Jingle Bell Rocks! will freely explore this alternative Christmas universe as we follow Solomon’s marathon radio show. Songs, comments and performances will spark fresh ideas, clips and interviews with collectors, musicians, fans and pop culture critics. By the time Jon switches off his mike, we’ll have discovered how and why this surprising groundswell of alternative Christmas music came to be.

“Why cant-a Santa pause for the cause? Give up the dough! Give up the dough!
Give up the dough on Xmas yo! I’m gettin mine, you gettin yours, that’s how Xmas is supposed ta be. A very merry Xmas for everybody, fight poverty, give to the needy.
Don’t be like the Grinch, cause the Grinch is greedy.”
–  Run D.M.C., Christmas Is

From the strange, sublime and unsettling universe of Xmas song poems to hardcore punk rock rants, from hilarious honky tonk tales to heartfelt one-hit wonders, rap to caustic hip hop, the film takes a fresh, ear-opening, and irreverent look at the astonishing collections of this vast subculture’s biggest connoisseurs, whose passion for Xmas songs is their unique way of coping with a holiday music mainstream most of us would rather avoid.

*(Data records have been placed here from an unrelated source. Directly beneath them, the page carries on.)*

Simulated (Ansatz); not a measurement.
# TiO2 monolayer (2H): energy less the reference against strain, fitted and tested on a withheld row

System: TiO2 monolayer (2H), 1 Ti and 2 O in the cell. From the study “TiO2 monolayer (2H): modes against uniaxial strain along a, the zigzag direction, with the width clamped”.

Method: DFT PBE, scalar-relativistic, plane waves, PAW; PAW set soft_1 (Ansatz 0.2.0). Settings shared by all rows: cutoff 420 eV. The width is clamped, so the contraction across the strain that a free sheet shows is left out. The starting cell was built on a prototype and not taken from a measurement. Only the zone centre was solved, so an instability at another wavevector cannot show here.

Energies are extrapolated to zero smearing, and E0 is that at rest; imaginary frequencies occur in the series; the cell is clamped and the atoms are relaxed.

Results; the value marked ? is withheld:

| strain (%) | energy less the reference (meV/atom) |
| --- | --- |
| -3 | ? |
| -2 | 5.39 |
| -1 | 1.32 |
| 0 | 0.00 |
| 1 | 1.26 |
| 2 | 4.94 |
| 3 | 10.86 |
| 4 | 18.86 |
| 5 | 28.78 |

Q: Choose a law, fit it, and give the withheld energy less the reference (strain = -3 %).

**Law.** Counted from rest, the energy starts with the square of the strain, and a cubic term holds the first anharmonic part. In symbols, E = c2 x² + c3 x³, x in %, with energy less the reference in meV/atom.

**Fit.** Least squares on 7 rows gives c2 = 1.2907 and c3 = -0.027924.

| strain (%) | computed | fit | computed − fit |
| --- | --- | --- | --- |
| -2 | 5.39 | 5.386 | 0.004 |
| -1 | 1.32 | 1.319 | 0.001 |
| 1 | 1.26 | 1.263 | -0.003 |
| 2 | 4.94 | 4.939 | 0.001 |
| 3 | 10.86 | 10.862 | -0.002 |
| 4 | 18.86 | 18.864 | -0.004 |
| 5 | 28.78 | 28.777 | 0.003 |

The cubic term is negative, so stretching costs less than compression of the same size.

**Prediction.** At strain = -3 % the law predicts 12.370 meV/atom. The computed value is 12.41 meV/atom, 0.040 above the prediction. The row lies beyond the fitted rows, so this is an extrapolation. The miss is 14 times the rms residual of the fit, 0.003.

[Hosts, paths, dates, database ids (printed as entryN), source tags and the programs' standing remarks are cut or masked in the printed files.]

“I waited in the shadows all night, But when he came he gave me a fright,
I wanted to reach out and hug him, But I just stood there, my knees trembling.
Santa came and took away my smile. Santa came on a nuclear missile.”
–  Heather Noel (Song Poem singer), Santa Came On a Nuclear Missile

In addition to an array of recording artists, we’ll meet legendary collector Andy Cirzan, who’ll dig just about anywhere for that one elusive Xmas gem; celebrated DJ and musicologist Dr. Demento, the godfather of the Christmas novelty song; Christmas music maniac James Austin, VP of A & R at Rhino Records, the hippest retro record label in the world; and punk rock singer/songwriter El Vez, whose Merry Mex-Mass concert we captured on film for the first time this past December.

Equal parts social history, pop culture pilgrimage and revealing character study, Jingle Bell Rocks! explores in charming, intimate, personal detail our love/hate relationship with Christmas music and how it helps us celebrate – or simply survive – the Yuletide season.